Terry had followed me to San Marcos, Texas, arriving shortly after my 1984 departure for Santa Fe, after eight years living in and around the Texas Hill Country college town crossed by two rivers, the Blanco and the San Marcos. Terry got to know Doug Hudson and Joey Geaccone, and like so many, he fell in love with the music of the Beacon City Band.
The band recorded only one album, in 1981. The back cover photo was taken outside nearby Gruene Hall, the oldest dance hall in Texas, with the extended Beacon City Bunch of friends. I'm there in my shorts and running shoes (I was running 50 miles a week that summer) beside my first wife, Susan, who's about six months pregnant with our daughter, Darcy--the baby bump is visible.
Two years later, the Beacon City Band anchored a compilation album of San Marcos singer-songwriter music called" Texas Summer Nights," produced by BCB fan Tracie Ferguson.
When I prepared a CD with the BCB music for Terry, I made a second one for my friend Kate Rosa in Truckee, California. Kate and I co-wrote "Come and Go" thirty years ago in Sonoma County, and I wrote "More" and "Waiting for the Apple Trees" for her. (All three are available here and from digital music sources including iTunes, Amazon, CD Baby, Spotify, and the rest.) Kate continues to sing and play in the high Sierras, and I was confident that she'd enjoy the Beacon City Band.

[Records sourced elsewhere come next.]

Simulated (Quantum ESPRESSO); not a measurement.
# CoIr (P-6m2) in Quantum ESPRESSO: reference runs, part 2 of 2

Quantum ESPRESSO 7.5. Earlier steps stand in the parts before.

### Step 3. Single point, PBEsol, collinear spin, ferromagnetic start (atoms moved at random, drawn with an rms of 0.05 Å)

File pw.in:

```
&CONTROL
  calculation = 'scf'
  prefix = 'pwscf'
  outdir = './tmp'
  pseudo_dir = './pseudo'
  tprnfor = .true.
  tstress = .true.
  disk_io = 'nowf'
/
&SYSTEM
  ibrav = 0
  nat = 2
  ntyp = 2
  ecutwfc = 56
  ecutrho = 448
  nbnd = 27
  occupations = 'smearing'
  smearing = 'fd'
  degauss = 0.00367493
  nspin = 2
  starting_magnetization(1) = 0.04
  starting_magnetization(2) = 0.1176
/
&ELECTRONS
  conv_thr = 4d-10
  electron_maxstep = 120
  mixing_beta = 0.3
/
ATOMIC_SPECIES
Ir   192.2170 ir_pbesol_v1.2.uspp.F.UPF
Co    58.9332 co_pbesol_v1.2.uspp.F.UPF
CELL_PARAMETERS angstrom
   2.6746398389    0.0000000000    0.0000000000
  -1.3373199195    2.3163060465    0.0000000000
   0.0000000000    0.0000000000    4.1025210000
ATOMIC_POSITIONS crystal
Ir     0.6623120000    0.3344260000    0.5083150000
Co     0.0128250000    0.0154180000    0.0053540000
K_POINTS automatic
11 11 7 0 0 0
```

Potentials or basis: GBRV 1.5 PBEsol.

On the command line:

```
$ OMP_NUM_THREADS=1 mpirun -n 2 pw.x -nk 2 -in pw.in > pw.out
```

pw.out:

She loved it. She wrote and wanted to learn more. I copied the album covers and labels and wrote her a long letter with details about the Beacon City Band. I also referred her to Ameripass: Aimless in America, my online memoir that includes extensive stories of the Beacon City Band and my San Marcos days. I sent all of this to her and, eventually, to Terry. Probably manufactured in a pressing of only 500 copies, this music has mostly disappeared with little trace; that's all there is on the Web, traces. In sharing the music and recollections with Terry and Kate, and with you here, I hope somehow, someday, that this extraordinary music and these extraordinary recordings will be revived and made available for all to enjoy.
This may sound fanciful, but my features about the Palisades Skateboard Team have led to an award-winning film and avid interest in the pre-Dogtown "Skateboarding's First Wave" of the 1960s. Many dozens of the LPs in my record collection are recordings originally made on 78rpm discs in the 1920s and 1930s, long out of print and as obscure as today's Beacon City Band recordings. Collectors passed around those rare 78s, which led to the recordings being reissued on modern records and, for those bluesmen still alive, second careers. Most of those recordings are now easily available on CDs and through digital downloads. "Beacon City Band" and "Texas Summer Nights" should be, too.